I must have made some strange noise or (more likely) mumbled a string of four-letter astonishments, because my daughter rushed over to look, confirming my hallucination with a "Holy sh*t" of her own. But I still couldn't wrap my head around it, and I wondered if this was one of those dreams where you dream that you've woken up and gone through your usual day, only it isn't your usual day. But if it was a dream, then why was my description still messed up? I checked my rank but everything must have happened so fast that it wasn't reflected on my page… not yet at least.
Some part of my brain still wasn't registering this entirely, almost as if I looked too close it might disappear, so instead I headed down to work on the boat for a while, as I'd originally planned. Just before she left for work my daughter called me.
"Hey, mom! You know what your rank is? #112!"
112? I decided maybe I wanted to head home and see how many sales that equaled. By time I reached the house, my rank was down to #42. My description was still broken, but sales were flooding in. By night's end, my rank reached #27, and I'd sold over 1983 books. Saturday saw another 1260 sales and a rank of #35. Sunday was 1017 and #34. Monday, 1036 and #31. Tuesday, 712 and #39. Wednesday had dropped to a still respectable 604 and a rank of #51.

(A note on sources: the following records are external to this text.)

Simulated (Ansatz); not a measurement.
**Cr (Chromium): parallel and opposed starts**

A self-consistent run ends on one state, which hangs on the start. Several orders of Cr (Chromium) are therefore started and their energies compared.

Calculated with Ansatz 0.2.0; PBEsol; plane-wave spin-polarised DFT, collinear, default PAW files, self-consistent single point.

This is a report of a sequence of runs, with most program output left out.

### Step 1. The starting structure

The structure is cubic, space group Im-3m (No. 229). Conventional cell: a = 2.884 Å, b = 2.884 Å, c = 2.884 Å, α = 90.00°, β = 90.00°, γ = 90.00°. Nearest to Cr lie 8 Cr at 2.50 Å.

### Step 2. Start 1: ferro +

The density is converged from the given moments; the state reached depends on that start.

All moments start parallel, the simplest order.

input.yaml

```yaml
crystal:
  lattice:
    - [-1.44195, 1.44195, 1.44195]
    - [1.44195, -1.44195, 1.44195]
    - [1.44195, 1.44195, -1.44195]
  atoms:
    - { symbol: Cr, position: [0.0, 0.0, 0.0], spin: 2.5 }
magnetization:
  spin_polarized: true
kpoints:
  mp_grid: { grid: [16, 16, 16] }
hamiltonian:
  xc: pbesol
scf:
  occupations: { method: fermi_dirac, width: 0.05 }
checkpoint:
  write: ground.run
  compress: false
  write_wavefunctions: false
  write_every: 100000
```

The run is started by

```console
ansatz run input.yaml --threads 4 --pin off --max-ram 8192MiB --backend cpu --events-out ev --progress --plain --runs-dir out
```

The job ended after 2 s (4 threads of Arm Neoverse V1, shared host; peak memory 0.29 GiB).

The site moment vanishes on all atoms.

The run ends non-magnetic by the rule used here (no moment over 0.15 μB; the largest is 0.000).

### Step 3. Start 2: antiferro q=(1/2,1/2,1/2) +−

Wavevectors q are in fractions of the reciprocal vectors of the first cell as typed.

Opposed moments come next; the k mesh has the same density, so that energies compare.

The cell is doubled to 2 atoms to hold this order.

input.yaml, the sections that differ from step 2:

As I write this it's been over a week since my description turned into diced sentences. Amazon has reassured me they understand my frustration and they are working to resolve this problem, though they "don't yet have an estimate of when it will be fixed." I knew once the initial surge of last Friday's visibility passed sales would drop but it is my hope things level out to a higher daily average than when I began. Whatever the case, this has been one blast of a ride; one I don't think I'll ever forget. My blog has gone from relative obscurity with random hits for 'stuffing box', 'cutlass bearing' and 'leaky decks' to hundreds of visitors searching for 'c.e. grundler', 'last exit in new jersey' and 'no wake zone' People are even searching for 'c.s. grundler', 'c.e. grindler' and 'c.e. grumbler' and finding me all the same, which leads me to believe word-of-mouth is building, and makes me grateful for a name that's easy to find even when it's wrong.
I really do hope Amazon can get my description ironed out soon, though friends have joked that I haven't done so bad with the chopped up one. Some have suggested perhaps I should invest some time and money into marketing in an effort to retain my 'Top 100' status, but the last week's events have only reinforced my desire to stick with my original plan: completing No Wake Zone.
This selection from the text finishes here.